Through GAP, Penhallow and Gardiner landed a licensing deal for Factory Records, the label helmed by the late Manchester scene-builder Tony Wilson. Factory Australasia would operate as an extension of that great British label, unleashing its roster of alternative rock and indie gems onto the Aussie market, from Joy Division and New Order, to Happy Mondays and others.
Penhallow learned the business, formed contacts and embarked on a path that would lift dance music from the underground and into the spotlight.
With the formation of Volition Records in the late 1980s, Penhallow assembled a stable of this country’s finest electronic acts, from Severed Heads to Boxcar, Itch-E and Scratch-E, Single Gun Theory, FSOM, Southend, Vision Four 5, and Sexing The Cherry.
The hits would come, thanks in part to the expansion of the BDO and the national rollout of the triple j radio network, which latched onto Severed Heads’ remix of “Dead Eyes Opened,” Southend’s “The Winner Is…” and Itch-E and Scratch-E’s “Sweetness and Light,” an ARIA Award winner for best dance release.
Volition’s acts were at home in the buzzing rave and club scene of the 1990s, but with a Penhallow masterstroke, found a fresh new audience with the traveling Big Day Out, and its Boiler Room, a specialist dance-music space within a wider one-day riot of rock and alternative.

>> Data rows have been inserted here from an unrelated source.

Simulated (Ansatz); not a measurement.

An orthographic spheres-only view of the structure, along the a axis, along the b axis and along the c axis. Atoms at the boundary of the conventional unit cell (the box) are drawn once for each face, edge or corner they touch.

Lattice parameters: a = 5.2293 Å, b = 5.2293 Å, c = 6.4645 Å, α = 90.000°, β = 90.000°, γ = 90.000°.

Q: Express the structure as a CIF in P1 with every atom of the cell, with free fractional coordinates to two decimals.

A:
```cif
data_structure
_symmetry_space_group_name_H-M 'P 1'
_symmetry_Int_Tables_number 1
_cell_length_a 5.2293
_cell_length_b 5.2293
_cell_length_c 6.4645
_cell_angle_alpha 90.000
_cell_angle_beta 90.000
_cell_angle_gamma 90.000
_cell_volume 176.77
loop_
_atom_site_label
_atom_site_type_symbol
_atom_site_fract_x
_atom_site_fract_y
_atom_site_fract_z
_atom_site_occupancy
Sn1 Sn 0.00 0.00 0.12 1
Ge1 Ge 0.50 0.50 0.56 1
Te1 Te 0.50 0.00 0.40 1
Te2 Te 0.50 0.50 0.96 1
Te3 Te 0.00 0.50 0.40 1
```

Penhallow’s signings, and other major stars of electronic music, from the Prodigy to Fatboy Slim and Aphex Twin, would pack out the Boiler Room, which he co-produced (the Gold Coast Parklands leg was, appropriately, a site storage room which would reach boiling point late in the day).
At its peak, the Big Day Out, co-founded by the late Ken West and Viv Lees, would sell 330,000 tickets in one round trip. Many would have been exposed to DJ and PA culture for the first time by paying a visit to the Boiler Room, a space that “impacted the electronic live music space in Australia for eternity,” reads a message from the producers of Sydney’s Electronic Music Conference. “Thank you for your incredible contribution, and thank you for the music, Mr. Penhallow.”
Penhallow even had a hand in the breakthrough of OMC and their hit “How Bizarre,” by inviting the NZ group on the 1997 BDO tour.
Volition would reach its end in the late ‘90s, and Penhallow ultimately handed his Boiler Room duties to the next generation. But his legacy is being remember by those who worked with him.
“We’ll miss you so much AP,” reads a social post from Boxcar. “You changed us and Australian music forever, from Severed Heads to Falling Joys, Vision Four Five, Itch-E & Scratch-E, Single Gun Theory, Sexing the Cherry, FSOM, Sisters Underground, Southend, Scattered Order, Ups & Downs…the sensational Robert Racic and Factory Music before that! A.P was a TRAILBLAZER”.
A post from Vision Four 5’s reads: “Definitely way too soon for a man with such drive, passion, energy and damn good artwork – ALWAYS. You’ll be missed Andy – you changed many many people’s lives for the better.”
Details on Penhallow’s death were unclear at the time of writing. He’s survived by his partner Virginia and brother John.